Millie: As for me and Frankie, we didn’t know each other or the other girls. We simply saw an advert on Explorers Connect, put our names into the hat, somehow got chosen and, well, the rest is history. This was back in 2020, when the first lockdown came in. So, yeah, three years ago now. I’ve felt compeled to undertake this challenge ever since watching a Netflix documentary called ‘Losing Sight of the Shore’.
Can you explain what the Talisker Atlantic Challenge is?
Now we’ve rowed it, it’s like 3000 miles of heaven and hell. But if you’d asked us before we’d set off, we’d have said it was the adventure of a lifetime and an incredible opportunity to test your fitness, resilience, mental toughness and your sea skills as you rowed 3000 miles across the Atlantic Ocean.
How do you prepare for such a mammoth challenge?
It all starts with the theoretical side, which involves compulsory courses like sea survival courses, navigation, first aid. It’s basically a week-long intensive course to get you up to scratch with the minimum of what we’d need. After that, it was on us to put in the work. Luckily, we all come from different sporting backgrounds, so we did our own personalised workouts that focussed on our fitness, and then we would come together for the more team-oriented tasks. After that, it was just a matter of spending 120 hours at sea with our boat, which is another requirement before you can head to the start line. That’s where we got to enjoy the full experience, although Weymouth isn’t exactly anything like the middle of the Atlantic. It’s coastal rowing so you can only go out in very specific conditions. Those 120 hours are when you get used to the other side of things - sleep deprivation, sea sickness, the routine.
What was the dynamic on the boat like?
Oh, we were so lucky. We’re such different people, but we had a great time, as weird as that sounds. We laughed every day. Sure, there were days we cried, but for the majority of it, we had a great time together and never argued or fell out. And a big part of that was saving some of our better questions until we were underway so that we got to know each other properly out there. That’s when we were able to just have really good discussions.

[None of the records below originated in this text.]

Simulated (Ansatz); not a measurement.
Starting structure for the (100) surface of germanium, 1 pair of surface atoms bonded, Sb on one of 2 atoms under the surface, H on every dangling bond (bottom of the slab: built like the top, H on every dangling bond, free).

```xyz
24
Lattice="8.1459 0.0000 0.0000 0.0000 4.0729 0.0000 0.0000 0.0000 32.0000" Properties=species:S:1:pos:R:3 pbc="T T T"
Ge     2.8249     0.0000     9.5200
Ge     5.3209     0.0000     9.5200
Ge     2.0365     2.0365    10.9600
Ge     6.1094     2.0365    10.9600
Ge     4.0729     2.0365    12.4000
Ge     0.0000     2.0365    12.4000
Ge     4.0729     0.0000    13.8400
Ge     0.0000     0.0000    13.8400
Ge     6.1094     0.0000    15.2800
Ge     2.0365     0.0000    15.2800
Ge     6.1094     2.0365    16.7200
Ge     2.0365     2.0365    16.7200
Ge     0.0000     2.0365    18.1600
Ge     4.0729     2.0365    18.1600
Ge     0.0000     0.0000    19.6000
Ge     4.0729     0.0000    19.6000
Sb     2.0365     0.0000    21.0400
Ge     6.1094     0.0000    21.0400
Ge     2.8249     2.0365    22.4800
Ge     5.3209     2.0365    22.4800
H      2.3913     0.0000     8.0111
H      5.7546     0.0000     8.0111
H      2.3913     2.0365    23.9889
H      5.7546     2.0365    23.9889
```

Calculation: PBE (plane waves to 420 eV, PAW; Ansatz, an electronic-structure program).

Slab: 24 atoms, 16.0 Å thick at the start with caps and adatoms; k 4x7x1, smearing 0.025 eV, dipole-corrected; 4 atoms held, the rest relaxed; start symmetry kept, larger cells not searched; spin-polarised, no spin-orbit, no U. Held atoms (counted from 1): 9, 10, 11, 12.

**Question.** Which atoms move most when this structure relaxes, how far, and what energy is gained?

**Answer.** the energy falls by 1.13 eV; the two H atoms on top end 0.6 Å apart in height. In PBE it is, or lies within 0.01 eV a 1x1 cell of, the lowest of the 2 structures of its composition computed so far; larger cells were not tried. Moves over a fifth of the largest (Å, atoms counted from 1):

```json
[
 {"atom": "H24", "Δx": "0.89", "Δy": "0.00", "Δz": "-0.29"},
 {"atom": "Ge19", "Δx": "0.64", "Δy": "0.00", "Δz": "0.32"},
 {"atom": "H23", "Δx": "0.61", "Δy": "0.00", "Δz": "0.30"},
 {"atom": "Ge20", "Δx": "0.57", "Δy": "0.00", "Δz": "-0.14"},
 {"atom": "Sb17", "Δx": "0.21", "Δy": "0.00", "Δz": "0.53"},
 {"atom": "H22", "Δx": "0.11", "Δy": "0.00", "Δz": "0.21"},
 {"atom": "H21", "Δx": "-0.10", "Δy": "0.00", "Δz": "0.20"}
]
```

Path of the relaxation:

What was a typical day like for you?
Wake up from whatever shift nap you're on, either the two hour sleep or the four hour sleep. Hopefully hit the sunrise shift because that's always the best, and then it’s about getting into a rhythm, finding that flow, and managing yourself. I would eat as much as physically possible between midday and mid-afternoon and then only have snacks… it’s just how your body adapts, but also those rehydrated meals are huge.
And then, once a week, you’d have to go overboard, into the ocean, to try and clean the underside of the boat of any barnacles. But the weather was always too choppy for any of us to stay in the water long enough to do a proper job. So in the end, we would sort of hang one of us over the side with goggles on and just try to scrub underneath the bow, which worked quite well.
What sort of foods were you eating?
Our favourite meal was this granola and raspberry cereal dish, which was so full of sugar and cream - it was about 900 calories for one pack. And then it was probably the macaroni cheese. Frankie definitely had the most varied diet. She would have things like kebab stews, or make beef hot pots. But the smell of those alone would make us feel really nauseous.
Did you have to endure any severe weather conditions?
Oh yeah. We had 10 days of severe winds and waves where we were forced to head south instead of steadily heading southwest, which didn’t impress us much. And then there was the heat. Most of us are real sunbaskers, but the temperatures kept getting hotter and hotter as we headed across the Atlantic, probably mid to high 30s, and then it would plummet at night to the point where it was pretty cold.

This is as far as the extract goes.